(LEAD) Defense committee passes bill allowing distinguished pop stars to defer enlistment
(ATTN: REWRITES headline, lead; UPDATES with more details in paras 2-9)
SEOUL, Nov. 20 (Yonhap) -- The National Assembly's defense committee on Friday approved a bill that would allow distinguished male pop culture artists to postpone their mandatory military duties.
The committee gave its nod to the bill to revise the Military Service Act to grant an exceptional right to defer military duties of acclaimed pop artists, such as BTS, who are recognized to have contributed to the elevation of the country's global reputation.
The bill must pass parliament's plenary session for final approval.
The revision was proposed by Rep. Jeon Yong-gi of the ruling Democratic Party in September after BTS became the first South Korean pop artist to reach No. 1 on the U.S. Billboard Hot 100 with its song "Dynamite."
"BTS members will be able to put off their enlistments until the age of 30 if this bill passes through a plenary session and a related enforcement decree is revised as well," the lawmaker said.
Under the current military law, BTS's eldest member Jin, born in 1992, is subject to enlistment by the end of the year. All able-bodied South Korean men between the ages of 18 and 28 are ordered to serve in the military for about two years for national defense against North Korea.
Military service exceptions or deferrals have been only given to international award-winning athletes and classical musicians in recognition of their roles in promoting the country's reputation overseas under the existing law.
The defense committee also approved the deployment extensions of South Korean military units in Somalia and the United Arab Emirates (UAE).
The parliamentary committee gave its nod to the government's request to extend the overseas deployments of the anti-piracy Cheonghae unit in Somalia and the Akh special forces unit in the UAE until the end of 2021.

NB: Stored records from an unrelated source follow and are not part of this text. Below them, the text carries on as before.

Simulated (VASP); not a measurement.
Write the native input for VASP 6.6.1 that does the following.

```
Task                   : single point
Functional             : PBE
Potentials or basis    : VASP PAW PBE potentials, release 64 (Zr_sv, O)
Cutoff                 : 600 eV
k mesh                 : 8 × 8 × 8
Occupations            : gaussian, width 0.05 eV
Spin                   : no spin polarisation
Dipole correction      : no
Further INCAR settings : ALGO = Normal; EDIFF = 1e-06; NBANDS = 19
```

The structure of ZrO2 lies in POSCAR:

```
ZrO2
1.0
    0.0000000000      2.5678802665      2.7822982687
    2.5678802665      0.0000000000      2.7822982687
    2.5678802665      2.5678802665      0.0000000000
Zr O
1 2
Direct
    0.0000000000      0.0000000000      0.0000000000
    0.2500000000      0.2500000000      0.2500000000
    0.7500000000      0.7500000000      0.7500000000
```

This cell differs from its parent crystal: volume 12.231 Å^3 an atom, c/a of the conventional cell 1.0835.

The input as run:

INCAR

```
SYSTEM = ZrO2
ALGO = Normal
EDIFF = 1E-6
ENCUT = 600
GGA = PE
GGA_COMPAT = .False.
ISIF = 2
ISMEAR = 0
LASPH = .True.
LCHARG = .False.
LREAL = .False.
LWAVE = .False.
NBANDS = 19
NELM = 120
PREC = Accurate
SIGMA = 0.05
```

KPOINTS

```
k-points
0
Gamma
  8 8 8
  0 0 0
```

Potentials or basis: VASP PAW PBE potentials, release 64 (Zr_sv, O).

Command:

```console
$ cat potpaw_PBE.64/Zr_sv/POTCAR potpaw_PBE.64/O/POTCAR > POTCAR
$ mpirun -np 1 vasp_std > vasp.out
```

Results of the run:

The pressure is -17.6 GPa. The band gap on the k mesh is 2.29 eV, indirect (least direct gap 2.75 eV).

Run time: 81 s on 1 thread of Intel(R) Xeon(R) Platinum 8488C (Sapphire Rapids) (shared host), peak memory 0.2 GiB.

South Korea has deployed its 300-member Cheonghae unit off the coast of Somalia since 2009 as part of its contribution to global efforts to tackle rampant piracy in the region. The areas of its mission cover the Gulf of Aden and the Strait of Hormuz.
The 150-team Akh unit has been helping train special forces in the UAE since 2011.
The overseas deployments have been renewed each year via parliamentary approval. The extensions have to be approved through plenary sessions by the National Assembly for final approval.